Of all the information in these diaries you may well find these passages, relating to family history and politics, the most interesting. On the other hand, you may have no interest at all in the odd sides my family. Well, I am fascinated, and never having talked to Roxanne found the experience worth recording. I don’t know why I called her your step great aunt. There’s no step about it. Mike is my blood uncle, and Roxanne his wife (although I think they are divorced). I suppose, strictly speaking, she is as much an aunt to me as Johnnie was. So, in fact, you must have four living aunts divided among three real uncles: i.e. two brothers to my mother (neither of whom have acknowledged you at all) and one brother to my father.
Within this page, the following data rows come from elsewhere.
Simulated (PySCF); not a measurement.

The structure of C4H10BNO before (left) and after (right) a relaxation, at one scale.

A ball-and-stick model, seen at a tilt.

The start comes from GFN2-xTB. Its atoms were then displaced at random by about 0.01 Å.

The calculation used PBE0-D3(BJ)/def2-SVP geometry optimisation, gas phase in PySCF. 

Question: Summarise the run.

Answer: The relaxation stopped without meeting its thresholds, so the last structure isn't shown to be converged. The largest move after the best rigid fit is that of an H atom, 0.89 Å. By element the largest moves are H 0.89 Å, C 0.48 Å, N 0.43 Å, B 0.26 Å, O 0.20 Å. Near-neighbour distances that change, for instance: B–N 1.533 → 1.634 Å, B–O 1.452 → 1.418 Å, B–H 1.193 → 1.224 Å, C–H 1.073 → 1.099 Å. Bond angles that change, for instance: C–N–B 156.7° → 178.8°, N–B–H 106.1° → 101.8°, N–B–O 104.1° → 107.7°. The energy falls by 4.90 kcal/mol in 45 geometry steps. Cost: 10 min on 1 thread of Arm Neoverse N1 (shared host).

But I ramble. I was not expecting to like Roxanne, though this was only a vague notion, partly because of things said by my mother (Roxanne having been late for Grandma Dolly’s funeral) and partly thanks to information from Martin and Michael (wicked stepmother kind of stuff). It took us a while to sort out what to do with the evening. I had gone to meet her at the Cumberland Hotel, but came unprepared with ideas for where to eat. In the end, I brought her back to Kilburn, to a fish restaurant, Beau Rivage on Belsize Road. There we gossiped till the waiters threw us out. The fish was excellent, if a touch expensive, but Roxanne insisted Mike had left her money for us to go out on the town.

Roxanne did most of the talking, out of a natural tendency to talk, I think, for she did not need much prompting. Firstly, we talked about the nuclear industry. She works as a public information officer for the NEA, I think, a nuclear monitoring agency in Paris, and she knows my stringer there, Michael Parrot (who, as it happens, has an extraordinary ability to make all his stories boring). Before she came back to Paris she worked at a high-level in the US nuclear licensing authority (NRC), Washington. So, previously, as an avid reader of ‘Nucleonics Week’ she must have read my stories; and now, as an information officer, I should be keeping in touch with her. So we talked about the state of the nuclear industry.

Then we moved on to Martin and Michael. Despite appearances, she says, Martin is the easier of the two to live with, the more confident and controlled. Michael tends towards an artistic temperament, and he can blow up. She says, Martin is Mike’s favourite, always has been; well, of course, he never lived with Michael. Roxanne does her best to compensate. Now Michael has reached 20, she remains determined not to support him, she gives him money for accommodation and pays for education but nothing more. Martin lobbies hard to pull his brother to London, says he is prepared to pay for him, and look after him. Whether out of loneliness or a need to foster his brother, I am not sure, but Roxanne does not think he should look after him. I had thought Martin was somewhat in awe of Michael’s looks and self-confidence, was a little jealous even, but Roxanne corrected that impression, saying that Michael looks up to Martin.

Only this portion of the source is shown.